In a preferred embodiment of the invention the switch means is a
reed switch controlled by an electromagnetic coil and includes a
permanent magnet biasing the reed switch into closed position. The
flux from the electromagnetic coil is fixed to operate in a
direction opposite to that of the magnetic field provided by the
permanent magnet.
In a second embodiment the switch is an SCR having its gate
positively biased and having the voltage across the gaseous
discharge lamp transformer coupled, rectified and inverted to serve
as a negative control voltage acting in opposition to the positive
bias on the gate. A unidirectional switch is used as the high
voltage sensing device which overrides the negative control
voltage, thereby permitting the biasing voltage to hold an SCR in a
conducting state until after the striking of the arc in the gaseous
discharge lamp has occurred.
BRIEF DESCRIPTION OF THE DRAWINGS
This invention will be more clearly understood by referring to the
drawings wherein similar reference characters denote similar
elements throughout the views, and in which:
FIG. 1 is a graph illustrating the voltage across the gaseous
discharge lamp as a function of time.
FIG. 2 shows the on and off state of the auxiliary lamp device as a
function of time.
FIG. 3 is a schematic diagram illustrating one embodiment of the
emergency lighting system in accordance with the present
invention.
FIG. 4 is a schematic diagram of an emergency lighting system in
accordance with another embodiment of the present invention.
DESCRIPTION OF THE INVENTION
FIG. 1 illustrates a graph of the lamp voltage plotted as a
function of time which will be useful in understanding the present
invention. It is assumed, by way of example, that the circuit
contains a gaseous discharge lamp with a ballast providing voltage
there-across with a maximum voltage of approximately 250 volts.

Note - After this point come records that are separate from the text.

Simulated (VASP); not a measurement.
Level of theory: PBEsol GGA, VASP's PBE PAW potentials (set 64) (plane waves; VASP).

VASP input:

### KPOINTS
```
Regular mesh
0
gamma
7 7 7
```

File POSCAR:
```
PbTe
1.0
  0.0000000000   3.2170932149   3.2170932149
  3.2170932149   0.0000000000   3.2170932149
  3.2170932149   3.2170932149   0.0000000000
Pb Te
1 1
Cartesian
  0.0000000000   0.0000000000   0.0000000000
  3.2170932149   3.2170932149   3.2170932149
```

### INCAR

When the lamp is initially turned on at time T1, the ballast
provides 250 volts to strike an arc in the cold lamp. The ballast
provides its full output voltage at this point which, in turn,
ionizes or breaks down the arc, causing it to strike. As soon as
the arc is struck the voltage across the lamp drops to
approximately 25 volts. As the arc heats up between times T1 and
T2, there is a relatively low light output as the voltage increases
across the lamp to approximately 85-90 volts at the time T2. At
this point there is a minimum acceptable light output from the
lamp. However, the light intensity, as well as the voltage,
continues increasing until time T3 at which time the normal
operating condition for the lamp is reached. At time T3 the voltage
across the lamp is approximately 135 volts with the lamp in a
normal fully on condition.
Assume next that a power interruption occurs at time T4. This
interruption may result from an opening of the power source by
tripping of a circuit breaker due to momentary overloading
conditions, etc. Assume further that the power is turned on again
at T5 following the interruption which occurred at T4. Immediately
the ballast potential rises to 250 volts. The lamp however does not
light because it is still in a hot condition and its hot striking
potential is higher than 250 volts. The unlit lamp therefore begins
to cool and after a certain length of time, until T6, the lamp has
cooled sufficiently for the 250 volts provided from the ballast to
restrike the arc. When this occurs, the operation of the lamp
repeats similarly to that described for a cold start wherein the
time interval from T6 to T7 reflects the warmup time required for
the lamp voltage to rise to approximately 85 volts. During the time
interval from T7 to T8, there is minimal desired or acceptable
light output until the normal operating condition for the lamp is
reached.
As is evident from the graph of FIG. 1, during the time interval
between T1 and T2, although the lamp is struck, there is in fact
insufficient light output from the lamp. Furthermore, following a
power interruption such as that illustrated during the time
interval between T5 to T6, the lamp will remain totally in an off
state without providing any light. Thereafter, again, an
insufficient illumination will be provided by this lamp between
times T6 and T7.
In order to alleviate the problem resulting from the use of gaseous
discharge lamps it would be beneficial and it is within the scope
of this invention to provide an auxiliary lighting system which is
capable of turning on during the time following a power
interruption. As is generally well known in the art, an
incandescent lamp has been typically used for auxiliary systems,
since such lamps can be turned on immediately without any delay. It
is therefore necessary to provide a switch for use in conjunction
with the incandescent lamp in a configuration wherein the switch
operates during the required time periods. Referring now to FIG. 2,
it can be seen that it is necessary that the switch operate in an
"on" state between times T1 and T2 during the warmup time of the
gaseous discharge lamp when there is insufficient light output.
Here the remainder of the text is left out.